Facing The Divine: A Brilliant Testament To An Extraordinary Poet

The great triumph of Jamila Hashmi's neglected novel is the passionate lyricism and deep poetic sensibility with which she captures the life, times and mystical quest of the great 19th-century Persian poet Qurat-ul-Ain Tahira

Facing The Divine: A Brilliant Testament To An Extraordinary Poet

What distinguishes heresy from faith, apostasy from honest belief, infidelity from religious ardour, and blasphemy from true awakening? How does it feel to undergo an intense mystical experience or a deep spiritual crisis that persuades one to cast off long-held beliefs and relinquish the comforting solace of home and hearth? Is the capacity to look beyond what is invisible to all, to be extraordinary and deeply insightful, a blessing or a curse? What is this passionate, overwhelming desire that some of us have always had to gaze upon Divinity - face to face?

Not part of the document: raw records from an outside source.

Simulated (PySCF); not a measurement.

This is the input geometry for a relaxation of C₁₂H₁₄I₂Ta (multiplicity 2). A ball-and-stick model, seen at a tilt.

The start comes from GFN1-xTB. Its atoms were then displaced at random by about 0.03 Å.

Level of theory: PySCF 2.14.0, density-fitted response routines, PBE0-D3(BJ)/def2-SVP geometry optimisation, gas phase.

The great triumph of Jamila Hashmi's neglected novel is the passionate lyricism and deep poetic sensibility with which she captures the life, times and mystical quest of the great 19th-century Persian poet Qurat-ul-Ain Tahira. This is a book to be savoured for its masterly use of language as well as intricate assessment of the religious, political, theological and spiritual movements and contestations of Tahira's epoch. Tahira is a poet of great and distinctive beauty and pathos and time and again her haunting Persian verse is skilfully employed by Hashmi to weave the story of her early life, her spiritual anguish, her mystical experiments, and then her pivotal association with the 19th century religion Babism. Babism drew on the Shaykhism movement in 19th century Iran and was founded by a young and charismatic merchant called Ali Muhammad from Shiraz who claimed prophethood. As in her magnum opus Dasht-e-Soos on the life and times of Mansoor Hallaj, Hashmi displays astounding knowledge of Islamic history and the various sects, fissures, schisms and contestations over the centuries. Her approach to Babism is not dogmatically castigatory; instead, she treats it as an outcome of the growing social discontent with the state of affairs in mid-nineteenth century Iran, a desire to claim religious ascendence by Persians, and the intense speculation about the arrival of Imam Mehdi that was rife at the times. Her literary virtuosity, penchant for history and masterly capturing of complex and controversial historical figures make Hashmi one of our foremost historical fiction writers.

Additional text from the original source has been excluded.